At one point, Bears defensive coordinator Vic Fangio was told that outside linebacker Pernell McPhee was done for the day.
Playing through a nagging left knee injury against the Broncos was becoming too much for his best player, regardless of McPhee’s admirable efforts.
“Then I look up and he’s out there two series later,” Fangio said.
What was going on?
“It was all about the situation of the game,” McPhee said. “At that time, I was just like coach, ‘Somebody’s got to make a play. I need to get back in. I feel like I need to make it.’ Unfortunately, I didn’t do it.”
An extra big play or two or three were needed from the Bears’ defense against the Broncos and quarterback Brock Osweiler, even if they were held to 17 points.
The Bears were a great unknown in Week 1 when they first faced the Packers. Since then, Fangio’s group has proven to be a competent, disciplined group capable of keeping the Bears close in any game.
Still, the defense’s performance against the Broncos was worrisome. Mental mistakes, communication errors and poor tackling led to big gains and ultimately a tough loss.

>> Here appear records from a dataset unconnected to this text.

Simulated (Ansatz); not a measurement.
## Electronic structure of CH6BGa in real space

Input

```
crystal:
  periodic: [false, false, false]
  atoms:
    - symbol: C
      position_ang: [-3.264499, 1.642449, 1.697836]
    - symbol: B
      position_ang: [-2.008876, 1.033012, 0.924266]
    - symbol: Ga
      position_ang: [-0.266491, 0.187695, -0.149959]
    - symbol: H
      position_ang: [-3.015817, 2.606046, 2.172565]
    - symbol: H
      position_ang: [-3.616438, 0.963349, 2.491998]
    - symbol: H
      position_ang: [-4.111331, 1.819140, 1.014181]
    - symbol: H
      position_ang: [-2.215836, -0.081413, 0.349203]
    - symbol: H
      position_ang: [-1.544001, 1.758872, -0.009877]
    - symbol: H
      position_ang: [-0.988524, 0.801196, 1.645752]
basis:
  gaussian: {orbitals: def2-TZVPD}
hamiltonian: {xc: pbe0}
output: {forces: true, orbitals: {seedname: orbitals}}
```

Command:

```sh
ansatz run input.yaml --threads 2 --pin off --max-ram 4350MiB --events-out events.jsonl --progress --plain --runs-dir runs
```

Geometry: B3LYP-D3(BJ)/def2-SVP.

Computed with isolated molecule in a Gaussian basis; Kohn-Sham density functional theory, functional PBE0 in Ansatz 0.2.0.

The Broncos’ 170 net yards rushing were the most the Bears have allowed this season, and the Broncos have the league’s No. 27 rushing game. In his first career start in place of a legend, Osweiler finished with a 127.1 passer rating – the best mark against the Bears since Rodgers’ exemplary 140.5 in the season-opener.
In all, the Bears dropped from the NFL’s eighth-best defense to the 14th after all the yards the Broncos piled up.
With Rodgers and the Packers hosting the Bears on Thanksgiving night, the Bears’ defense would seem to be showing cracks at the worst possible time.
“I don’t know if he’s the best, but there’s nobody better,” Fangio said.
Coach John Fox and his coaching staff are supposed to level the so-called playing field between the Bears and the Packers.
For far too long, quarterback Jay Cutler has struggled against defensive coordinator Dom Capers’ defense – will offensive coordinator Adam Gase be the difference?
For too many seasons, the Bears’ defense has been methodically shredded by Rodgers – will Fangio’s 3-4 scheme do better than their previous Cover-2 base defense?
With running back Matt Forte and receiver Alshon Jeffery returning from injury to strengthen the offense, it would seem that the latter would be the more complicated issue for this week.
Bears players have promised that a repeat of last year’s debacle at Lambeau Field, when Rodgers threw for six first-half touchdowns in a 55-14 rout, won’t happen again. At the very least, the season opener provided reasons to believe that, considering the Bears led 13-10 at halftime.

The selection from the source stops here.